Tool for monitoring hosts nvme devices smart-attributes.
This tool reads smart attributes which provided by nvme-cli tools from list of hosts and compare values with specified parameters in config.
Ensure the nvme-cli tool is installed on the hosts you need to monitor.
cd /optgit clone https://github.com/igor-kremin/automon.git nvmemonitor/opt/nvmemonitor/nvmemonitor --add example.com
cd /opt/nvmemonitorgit pull
- create config
/opt/nvmemonitor/nvmemonitor.conf, add hosts as many as you wish.
available_spare__less=10
percentage_used__grater=80
temperature__grater=60
[host1.exmaple.com] # host in Germany
device /dev/nvme0n1 # INTEL
device /dev/nvme1n1 # INTEL
percentage_used__grater=90
[host2.exmaple.com:4444] # host in Ireland
device /dev/nvme0n1 # SAMSUNG
device /dev/nvme1n1 # TOSHIBA
device /dev/nvme2n1 # SAMSUNG
Configuration file allow comments, from symbol # to end of line.

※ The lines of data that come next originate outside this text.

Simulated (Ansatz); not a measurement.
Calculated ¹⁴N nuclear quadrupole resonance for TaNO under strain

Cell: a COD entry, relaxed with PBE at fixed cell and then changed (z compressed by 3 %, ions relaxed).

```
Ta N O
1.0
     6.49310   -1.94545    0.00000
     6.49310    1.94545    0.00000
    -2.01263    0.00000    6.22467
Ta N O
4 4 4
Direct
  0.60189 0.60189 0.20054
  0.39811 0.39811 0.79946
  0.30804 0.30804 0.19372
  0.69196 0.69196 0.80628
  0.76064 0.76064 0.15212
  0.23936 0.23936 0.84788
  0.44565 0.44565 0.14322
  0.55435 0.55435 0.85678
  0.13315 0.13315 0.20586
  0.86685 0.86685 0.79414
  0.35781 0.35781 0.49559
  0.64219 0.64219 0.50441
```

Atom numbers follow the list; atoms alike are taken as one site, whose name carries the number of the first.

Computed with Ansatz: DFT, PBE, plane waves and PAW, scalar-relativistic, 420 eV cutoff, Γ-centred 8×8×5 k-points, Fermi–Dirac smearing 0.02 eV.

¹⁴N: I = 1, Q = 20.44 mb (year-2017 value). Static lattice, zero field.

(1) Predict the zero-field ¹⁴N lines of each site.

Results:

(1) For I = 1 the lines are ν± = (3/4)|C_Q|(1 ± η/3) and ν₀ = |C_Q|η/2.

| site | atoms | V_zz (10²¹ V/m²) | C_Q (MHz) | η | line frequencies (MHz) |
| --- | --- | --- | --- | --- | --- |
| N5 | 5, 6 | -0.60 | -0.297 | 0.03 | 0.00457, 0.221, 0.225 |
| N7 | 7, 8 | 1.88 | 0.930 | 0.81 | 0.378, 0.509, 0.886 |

Syntax of nvmemonitor.conf file:
list of monitored paramethers with suffixes __less or __grater , which are the same for all listed hosts.
<param>__<less|grater>=<value> ex: available_spare__less=10 - will inform you if the smart value would be less 10
<host>[:port] ex: [server2.example.com:4444]
device /dev/<nvme> ex: device /dev/nvme0n1
list of monitored paramethers for the host previously defined.
<param>__<less|grater>=<value> ex: percentage_used__grater=90 - will inform you if the smart value would be grater 90 only on the server2.exmaple.com
sample output and list of available attributes from nvme-cli software
critical_warning : 0
temperature : 40 C (313 Kelvin)
available_spare : 100%
available_spare_threshold : 10%
percentage_used : 6%
endurance group critical warning summary: 0
data_units_read : 1,127,748,199
data_units_written : 2,821,015,917
host_read_commands : 104,667,029,322
host_write_commands : 110,234,002,637
controller_busy_time : 296,158
power_cycles : 20
power_on_hours : 24,532
unsafe_shutdowns : 1
media_errors : 0
num_err_log_entries : 0
Warning Temperature Time : 0
Critical Composite Temperature Time : 0
Temperature Sensor 1 : 40 C (313 Kelvin)
Thermal Management T1 Trans Count : 0
Thermal Management T2 Trans Count : 0
Thermal Management T1 Total Time : 0
Thermal Management T2 Total Time : 0
Each attribute values coverts to int for comparing.
For temperature attributes Celsius value is selected.
alert command will use program /opt/bin/alert-via-telegram to send the test result to telegram
alert-via-telegram, thanks to Gena Makhomed, can be found here https://github.com/makhomed/automon/blob/master/bin/alert-via-telegram
alert program receive one command. See source of /opt/automon/bin/alert-via-telegram program for details.
Using /opt/automon/bin/alert-via-telegram as example you can write own alert program for sending alerts via email or SMS or via any other way.
nvmemonitor test shows smart test results if any warning occured.
nvmemonitor alert sends smart test results to alert program if any warning occured.
nvmemonitor --add <host>[:port] [<host>[:port]] adds host(s) and its devices to config nvmemonitor.conf.``
nvmemonitor --show <host>[:port] [<host>[:port]] shows devices on hosts.
nvmemonitor --list list all monitored devices.
nvmemonitor --progress shows progress information when passing.
If you want to use alert to telegram you have to to create Telegram bot and configure telegram-send script. Detalis see in https://pypi.python.org/pypi/telegram-send documentation.
To work properly you need to configure promptless ssh connection to necessary hosts.
It can be done via ssh-keygen -t rsa and copy public key from /root/.ssh/id_rsa.pub
to /root/.ssh/authorized_keys on monitored servers.
Also you need to check connection with monitored server with command ssh example.com and answer yes to ssh question:
or you can use the following commands
ssh-keygen -q -N ""
ssh-copy-id host1.example.com
Ensure configuration file exists /opt/nvmemonitor/nvmemonitor.conf and define hosts to check inside it.
After it configure cron job, for example, in file /etc/cron.d/nvmemonitor:
0 * * * * root /opt/nvmemonitor/nvmemonitor alert